American Zombie may sound like a one-joke, one-note spoof. It isn’t, and to illustrate the difference, let me sidetrack for a second. Back in 2005, The Daily Show‘s Ed Helms did a three-part series of short skits called Zombie-American. Helms played Glen, a chatty zombie who wanted us to know that despite his decomposition and his culinary preferences, he was really just like you and me. Zombie-American is funny on a sketch level — it’s something you would’ve expected to see Helms do on a Halloween episode of The Daily Show — but it doesn’t delve too deeply into its subject; it wastes much of its last third on gags about how much Glen the zombie sucks at basketball. American Zombie is a whole other animal.
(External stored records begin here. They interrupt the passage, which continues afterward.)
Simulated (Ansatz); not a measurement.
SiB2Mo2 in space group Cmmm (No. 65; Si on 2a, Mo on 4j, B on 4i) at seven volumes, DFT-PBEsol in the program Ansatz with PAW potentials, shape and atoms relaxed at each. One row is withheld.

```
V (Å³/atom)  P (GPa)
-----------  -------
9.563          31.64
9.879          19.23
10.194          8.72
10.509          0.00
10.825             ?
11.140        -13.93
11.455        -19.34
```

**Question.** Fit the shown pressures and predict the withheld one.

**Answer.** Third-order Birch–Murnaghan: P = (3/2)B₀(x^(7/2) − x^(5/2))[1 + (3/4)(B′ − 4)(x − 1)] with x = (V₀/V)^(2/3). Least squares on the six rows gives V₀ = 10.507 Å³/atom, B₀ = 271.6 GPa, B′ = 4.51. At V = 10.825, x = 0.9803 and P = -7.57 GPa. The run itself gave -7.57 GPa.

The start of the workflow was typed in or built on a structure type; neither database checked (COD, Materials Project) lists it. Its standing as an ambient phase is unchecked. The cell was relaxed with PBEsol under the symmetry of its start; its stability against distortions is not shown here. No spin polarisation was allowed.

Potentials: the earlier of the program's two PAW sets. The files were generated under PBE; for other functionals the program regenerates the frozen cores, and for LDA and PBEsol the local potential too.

Grace Lee was previously best known for 2005’s The Grace Lee Project, in which the Korean-American documentarian went around finding lots of other people who shared her name. My guess is that she’s about to become a lot better-known for American Zombie, and not just because of the surefire comedy-horror angle. The script by Lee and Rebecca Sonnenshine is packed with convincing detail. When we visit the offices of ZAG — the Zombie Advocacy Group — there are various Altmanesque overheards, like “They can’t call you a brain-eater. That’s harassment.” ZAG’s leader is Joel (Al Vicente), pronounced “Yoel,” a very high-functioning zombie who tirelessly looks after the growing undead community in Los Angeles. Joel natters on, huffy and easily offended, like a zombie Adam Goldberg.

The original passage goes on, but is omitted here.